Setting rules for your own behavior and those of others is one way of making sure things get off to a dandy start. The illustration here is of my mental welcome sign, inspired by the behavior of my ex.
- Tolerate abusive behavior
No more excuses such as “she/he didn’t mean it,” “it’s just the way she/he is,” “everyone does this now again when he/she is frustrated” or whatever excuse and form of denial comes to mind. And, yes, it includes your own behavior as well as those of other people, even those you may be related to. Normalizing abuse isn’t healthy and happens also to enable the behavior.
Among the abusive behaviors you should no longer allow in your life are name-calling, scapegoating, gaslighting, stonewalling, and any other behavior that is intended to make you feel lousy about yourself or motivated by a need to control you.
Abuse is never okay.
- Let someone control you (or be the controller)
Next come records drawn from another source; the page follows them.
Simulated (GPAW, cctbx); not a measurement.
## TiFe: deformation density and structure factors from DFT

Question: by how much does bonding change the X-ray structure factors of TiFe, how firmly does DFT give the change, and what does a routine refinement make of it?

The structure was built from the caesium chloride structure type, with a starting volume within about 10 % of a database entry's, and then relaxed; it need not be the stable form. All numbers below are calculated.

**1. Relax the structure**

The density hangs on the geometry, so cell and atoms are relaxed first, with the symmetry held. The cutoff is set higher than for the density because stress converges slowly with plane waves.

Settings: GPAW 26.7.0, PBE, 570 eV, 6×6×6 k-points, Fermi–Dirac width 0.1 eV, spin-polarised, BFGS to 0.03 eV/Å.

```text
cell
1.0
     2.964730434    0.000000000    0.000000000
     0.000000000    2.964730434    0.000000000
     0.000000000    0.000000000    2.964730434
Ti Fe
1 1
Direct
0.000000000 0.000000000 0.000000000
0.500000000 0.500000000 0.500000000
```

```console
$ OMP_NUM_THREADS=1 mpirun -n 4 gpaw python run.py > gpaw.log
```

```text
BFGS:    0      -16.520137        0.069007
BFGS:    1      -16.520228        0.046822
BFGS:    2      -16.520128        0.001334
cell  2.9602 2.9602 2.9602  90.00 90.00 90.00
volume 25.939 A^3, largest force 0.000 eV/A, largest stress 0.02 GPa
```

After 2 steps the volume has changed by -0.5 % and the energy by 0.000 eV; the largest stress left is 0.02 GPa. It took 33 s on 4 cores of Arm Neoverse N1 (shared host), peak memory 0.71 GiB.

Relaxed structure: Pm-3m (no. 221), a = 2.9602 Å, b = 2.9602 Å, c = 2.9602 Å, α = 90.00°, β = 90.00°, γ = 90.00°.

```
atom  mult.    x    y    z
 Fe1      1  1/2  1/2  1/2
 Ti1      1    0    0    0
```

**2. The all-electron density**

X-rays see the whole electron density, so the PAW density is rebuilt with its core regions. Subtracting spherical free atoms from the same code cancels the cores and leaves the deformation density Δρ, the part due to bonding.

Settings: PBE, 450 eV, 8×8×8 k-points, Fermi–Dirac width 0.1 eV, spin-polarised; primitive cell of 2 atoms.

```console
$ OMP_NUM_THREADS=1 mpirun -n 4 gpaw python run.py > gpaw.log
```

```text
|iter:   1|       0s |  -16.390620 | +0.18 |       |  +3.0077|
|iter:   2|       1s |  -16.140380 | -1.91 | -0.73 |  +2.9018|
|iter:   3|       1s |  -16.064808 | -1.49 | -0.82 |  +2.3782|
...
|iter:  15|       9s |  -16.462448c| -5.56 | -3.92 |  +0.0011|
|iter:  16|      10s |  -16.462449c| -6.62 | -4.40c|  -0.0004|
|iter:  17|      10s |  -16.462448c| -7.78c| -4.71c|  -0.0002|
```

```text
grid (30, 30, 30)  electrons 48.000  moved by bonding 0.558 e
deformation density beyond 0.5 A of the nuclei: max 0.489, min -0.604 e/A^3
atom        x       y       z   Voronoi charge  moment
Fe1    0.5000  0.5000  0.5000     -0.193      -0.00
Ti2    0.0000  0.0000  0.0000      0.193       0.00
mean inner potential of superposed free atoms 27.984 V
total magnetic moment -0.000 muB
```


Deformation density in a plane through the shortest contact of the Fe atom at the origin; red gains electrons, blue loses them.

If you already have issues trusting your own perceptions and judgment because you grew up with a controlling parent, you may initially be comfortable handing the reins of life over to someone else. It can be oddly reassuring that someone else is in charge of decisions, especially if voicing your opinion or taking risks makes you anxious Alas, this basically consigns you to your childhood room forever and further reduces your sense of yourself. Having a sense of personal agency is key to thriving, as is learning to take reasonable risks as well as figuring out how to recover from mistakes. Besides, it’s important to learn to distinguish between helpful behavior and a need for control; with practice, you’ll be able to tell the difference.
And if you’re the controller, wouldn’t you rather have relationships with people who are being their real selves? Think about it.
- Tell anyone that things could always be worse
The start of a new year is the perfect time to chuck those platitudes and actually listen to people with empathy and understanding. I honestly believe that people revert to those sayings— “what doesn’t kill you, makes you stronger,” “I know exactly what you’re feeling,” “When life hands you lemons, make lemonade,” “Find the positive in every experience”—because they think they must say something. But listening to someone doesn’t require you to say anything.
Just listen and stay silent, instead of serving up words that have no meaning. Be present, and look into the speaker’s eyes.
- Keep the peace at all costs
Do you feel as though you bite your tongue, walk on eggshells, or revert to pleasing when there’s an argument or disagreement? Disagreeing with people is a part of life, as long as the disagreement is framed in mutual respect, and verbal abuse (name-calling, trying to make the person feel shame, stonewalling, and the like) is absent. Daughters who grew up in households in which a controlling parent was at the helm often shun any hint of conflict and end up stifling themselves to keep the peace. Similarly, those raised by a parent high in narcissistic traits often learn to duck under the radar and do their best to disappear; these are, according to Dr. Craig Malkin’s book Rethinking Narcissism, “echoists,” people who actually lack healthy amounts of self-regard.
Don’t stifle your voice going forward; it’s the only one you have and it’s unique.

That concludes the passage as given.